Less Government, Less Economic Trouble

October 8, 2010 by

Government spending — whether on our current armed forces and their more than 800 foreign bases or on “green” energy and other government-favored projects — does not produce prosperity. It only diverts resources. FULL ARTICLE by Robert Higgs

{ 4 comments }

Dagnytg October 8, 2010 at 5:16 pm

Though our current economic troubles are complex, many mainstream economists have endorsed the simplistic Keynesian theory…

Though I agree with the article, the sentence and premise above I find disturbing because I don’t see Keynesian theory or policies as simple nor do I see our economic problems as complicated.

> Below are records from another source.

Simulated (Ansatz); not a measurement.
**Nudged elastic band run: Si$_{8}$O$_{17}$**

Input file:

Our economic troubles are not complex…they’re only complex when seen through the eyes of Keynesian theory.

The policies derived from Keynesian theory create huge perversions in the market and henceforth, complexity. Remember it’s Keynesian theory and policies that created the boom and are being reapplied to the bust (and this cycle has repeated itself for over a century).

I may be debating semantics but if their ideas were truly simple, they would just drop money from helicopters. (I know that has been suggested but even that undertaking is not simple. It would take much effort and planning and would change nothing.)

Austrian theory is truly simple…don’t do anything…let the market clear out malinvestment and heal itself. (Of course, having sound money would end a lot of complexity but that is another issue.)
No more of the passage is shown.